M+’s upcoming Special Exhibition, Canton Modern: Art and Visual Culture, 1900s–1970s, presents twentieth-century Cantonese art and visual culture in its full complexity as an important chapter in global modernism. The exhibition traces radically new ways of thinking about art and its purpose in Guangzhou and Hong Kong in the early twentieth century, and explores how the artistic and cultural paths of the two cities diverged and intersected after 1949.
In this interview, curators Tina Pang and Alan Yeung reflect on the exhibition’s concept and key messages as well as its relevance to M+, Hong Kong, and beyond.
Can you explain the exhibition title, Canton Modern: Art and Visual Culture, 1900s–1970s?
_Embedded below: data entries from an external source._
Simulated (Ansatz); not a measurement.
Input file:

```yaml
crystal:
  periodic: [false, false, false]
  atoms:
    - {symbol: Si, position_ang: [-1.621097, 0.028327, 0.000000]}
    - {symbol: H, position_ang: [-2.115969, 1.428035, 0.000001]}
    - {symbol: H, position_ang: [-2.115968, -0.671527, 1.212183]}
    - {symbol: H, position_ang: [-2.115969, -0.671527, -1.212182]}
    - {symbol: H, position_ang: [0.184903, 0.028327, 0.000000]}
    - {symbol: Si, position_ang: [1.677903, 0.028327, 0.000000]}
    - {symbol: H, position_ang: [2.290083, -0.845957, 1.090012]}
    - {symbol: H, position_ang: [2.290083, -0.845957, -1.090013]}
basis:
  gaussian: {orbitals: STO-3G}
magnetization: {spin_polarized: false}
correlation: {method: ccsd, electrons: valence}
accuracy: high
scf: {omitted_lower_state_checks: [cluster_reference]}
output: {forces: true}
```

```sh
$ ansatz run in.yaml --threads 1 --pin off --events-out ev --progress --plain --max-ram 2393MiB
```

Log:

‘Canton’ is the historical name of Guangzhou in English and several European languages. In this exhibition title, however, it refers more broadly to the Cantonese-speaking region centred on Guangzhou and Hong Kong. Between 1757 and 1842, Guangzhou was the Qing dynasty’s only port for foreign trade. It was thus in the paradoxical position of being located on the cultural periphery within China but open to the rest of the world. After Hong Kong was ceded to Britain in 1842, it gradually took over Guangzhou’s role. From these two port cities, the Cantonese-speaking diaspora spread to Southeast Asia, the Americas, and other places, expanding far beyond the geographical boundaries of Guangdong province. In the early twentieth century, many Cantonese intellectuals, including Sun Yat-sen, studied in Japan and were influenced by the Meiji Restoration. This long exposure to foreign cultures set the stage for Guangdong to become a hotbed for new ideas about art and politics.
The Chinese transliteration of ‘modern’ dates from the late 1920s and captures the period’s imagination of modern life and social progress. The corresponding notion of ‘modernisation’ evokes a national aspiration that has gradually taken hold in China since its defeat in the Opium War in 1842. In terms of art and culture, ‘modernism’ refers to a conscious departure from tradition.
Canton Modern’s timeframe begins roughly with the lease of Hong Kong’s New Territories to the British in 1898 following the First Sino-Japanese War (1894–1895). The exhibition spans major historical events, including the Xinhai Revolution, which overturned the Qing dynasty in 1911; the Second Sino-Japanese War (1937–1945); the Chinese Civil War (1945–1949); the founding of the People’s Republic of China in 1949; the Cultural Revolution (1966–1976); and the onset of China’s reform and opening-up in 1978.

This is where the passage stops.